History is written by the victors.

General Franco army and militias with the support of fellow fascist dictators Hitler and Mussolini seized control of Spain during the Civil War 1936-1939. 500 000 or more Spanish citizens fled across the border, mainly into France. The war didn’t end in Spain nor did it end in 1939, Franco unlike his fellow fascist dictators did not give up power, but held onto it until his death in 1975. Under his regime 187 concentration camps were still open for business and hundreds of thousands tortured and disappeared. Tens of thousands babies stolen from their mothers at birth and given up for adoption without consent.  

The Pact of Forgetting was an attempt to put the past behind them and move on. It was ratified in the Spanish Parliament in 1977 and a general amnesty entailed. We see similar and more recent cases in, for example, South Africa, Northern Ireland and Rwanda.

Robert Harris’s Fatherland plays with this narrative. Hitler, like Franco has won the war and the Nazi leader is going to meet the American President John F Kennedy. This may seem farfetched but Franco, of course, did meet with Nixon, the Pope and most other right-wing world leaders. But in this narrative a lowly officer in the Kripo, the German criminal police, investigates the killing of Nazi officials who took part in the Wannsee Conference in 1942.  That was where the Final Solution was ratified. Hitler did not attend. Six million Jews and millions of other nationalities were killed. The world knows nothing of this and by bumping off those that attended the conference and cleaning up the concentration camps Hitler’s crimes can be righted by the disappearance of the witnesses to history.  
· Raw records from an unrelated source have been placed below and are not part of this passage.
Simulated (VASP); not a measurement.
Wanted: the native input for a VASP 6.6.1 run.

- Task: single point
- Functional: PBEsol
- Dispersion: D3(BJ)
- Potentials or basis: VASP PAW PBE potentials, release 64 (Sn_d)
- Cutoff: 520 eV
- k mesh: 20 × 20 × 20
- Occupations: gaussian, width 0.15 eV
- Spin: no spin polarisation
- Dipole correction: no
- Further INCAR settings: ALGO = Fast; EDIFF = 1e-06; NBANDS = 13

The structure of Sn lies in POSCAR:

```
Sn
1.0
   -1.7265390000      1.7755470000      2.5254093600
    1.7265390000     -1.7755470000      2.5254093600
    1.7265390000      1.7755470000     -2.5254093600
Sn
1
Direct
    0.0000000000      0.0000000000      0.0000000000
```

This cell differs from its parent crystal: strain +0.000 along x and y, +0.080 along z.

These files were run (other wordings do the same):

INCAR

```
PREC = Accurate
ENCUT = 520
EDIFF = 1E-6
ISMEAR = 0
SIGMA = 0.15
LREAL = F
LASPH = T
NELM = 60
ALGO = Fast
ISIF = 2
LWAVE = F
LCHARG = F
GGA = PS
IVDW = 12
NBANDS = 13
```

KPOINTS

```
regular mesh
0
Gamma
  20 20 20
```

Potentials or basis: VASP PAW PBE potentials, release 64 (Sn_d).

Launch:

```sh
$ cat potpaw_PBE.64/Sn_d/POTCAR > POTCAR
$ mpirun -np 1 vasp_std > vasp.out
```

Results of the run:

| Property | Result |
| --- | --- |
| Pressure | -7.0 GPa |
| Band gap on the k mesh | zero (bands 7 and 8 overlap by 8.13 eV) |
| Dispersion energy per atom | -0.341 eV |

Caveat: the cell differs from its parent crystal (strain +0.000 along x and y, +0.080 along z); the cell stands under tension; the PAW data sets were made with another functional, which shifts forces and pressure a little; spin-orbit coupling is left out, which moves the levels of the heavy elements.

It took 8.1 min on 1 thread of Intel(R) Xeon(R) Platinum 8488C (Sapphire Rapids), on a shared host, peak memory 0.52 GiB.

Franco’s victims had no voice and certainly no Nuremberg show trial. Maria Martin was a child during the Civil War. One of seven living in a little village in Castalia La Mancha. Her mother was taken from the fields, her head shaven and murdered by locals that accused her of being a ‘red’, ‘disappeared’, her body found naked. They killed 27 men and three women, including her mother. She recalled how afterwards older children threw stones at her. Later when she started leaving flowers at the side of the road where her mother’s nude body was found, villagers made signals that they’d slit her throat too. Official letters were returned telling her she’d be next if she didn’t stop pestering them with request to return her mum’s body for a proper funeral so she could be laid to rest.  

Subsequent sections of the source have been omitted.